Radial Basis Function regression
Basis function regression where each new feature is based on the distance to a prototype, hence the basis is "radial." The resulting curve is a superposition of "bumps," one at each prototype. Such models are motivated by regularization theory and Gaussian process theory. The basis functions are adapted by moving the prototypes or reshaping the bumps. See "Introduction to Radial Basis Function Networks", "Regularization Theory and Neural Networks Architectures", and "How do MLPs compare with RBFs?".

Generalized linear model
Linear regression except the conditional density of y is an arbitrary function of Ax, i.e. there is not simply additive noise. For example, a Poisson model for y, where the Poisson rate is equal to Ax, is a generalized linear model. Logistic regression is also a kind of generalized linear model. The attraction of such models is that the parameter A can be learned in a very similar way as for linear regression. See McCullagh&Nelder.

Logistic regression
A conditional statistical model of binary variable y given measurement vector x. The probability that y is 1 is given by the logistic function applied to a linear combination of x. That is, p(y=1) = 1/(1+exp(-a*x)). Logistic regression is a generalized linear model (and is really logistic linear regression). The row vector a is the parameter of the model. Logistic regression gives rise to a linear classifier. See a logistic regression overview and "Why the logistic function?".

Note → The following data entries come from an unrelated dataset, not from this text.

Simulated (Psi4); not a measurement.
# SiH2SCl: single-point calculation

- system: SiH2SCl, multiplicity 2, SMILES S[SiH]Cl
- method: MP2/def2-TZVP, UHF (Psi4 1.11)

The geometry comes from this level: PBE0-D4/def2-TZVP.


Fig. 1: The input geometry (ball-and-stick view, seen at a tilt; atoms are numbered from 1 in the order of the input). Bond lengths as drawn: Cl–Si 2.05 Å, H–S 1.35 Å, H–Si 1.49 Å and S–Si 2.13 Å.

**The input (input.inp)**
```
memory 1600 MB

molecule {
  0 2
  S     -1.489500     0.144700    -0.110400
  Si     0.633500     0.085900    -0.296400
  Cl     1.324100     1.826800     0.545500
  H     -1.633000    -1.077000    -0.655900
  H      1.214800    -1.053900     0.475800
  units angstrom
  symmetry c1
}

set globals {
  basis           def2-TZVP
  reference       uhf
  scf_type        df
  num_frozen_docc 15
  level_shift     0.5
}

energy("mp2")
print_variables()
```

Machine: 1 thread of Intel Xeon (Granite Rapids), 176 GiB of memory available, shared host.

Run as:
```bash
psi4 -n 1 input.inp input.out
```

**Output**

Gaussian process classifier
A non-parametric logistic regression model analogous to Gaussian process regression. It is equivalent to using basis functions in logistic regression. See "Bayesian Classification with Gaussian Processes" and Rasmussen's Web site.

Feed-forward neural network regression
Basis function regression with adaptive basis functions. Given a measurement vector, each layer of the network makes a linear transformation and then applies a nonlinearity to each vector component. For example, a two-layer network has y = A2*f(A1*x) + e. The matrix A2 contains the basis coefficients while the matrix A1 adapts the basis. The nonlinearity f is fixed and is typically chosen to be a smoothed step function. The resulting basis contains oriented step functions with varying slope. See Bishop and "How many hidden layers should I use?".

Feed-forward neural network density model
Neural network regression except the conditional density of y is an arbitrary function of the network output, i.e. there is not simply additive noise. An example is logistic network regression. Follows the same principle as a generalized linear model.

Additive regression
A multivariate regression expressed as the sum of univariate regressions. That is, y is a sum of functions applied to the components of x, plus additive noise: y = sum_i f_i(x_i) + e. When the conditional density of y is an arbitrary function of sum_i f_i(x_i), such as a logistic additive regression, then you have a generalized additive regression. The parameters of the model are the functions f_i, which are learned recursively by another regression model. These models are very useful for visualization (also see projection pursuit regression). See Hastie&Tibshirani and Backfitting.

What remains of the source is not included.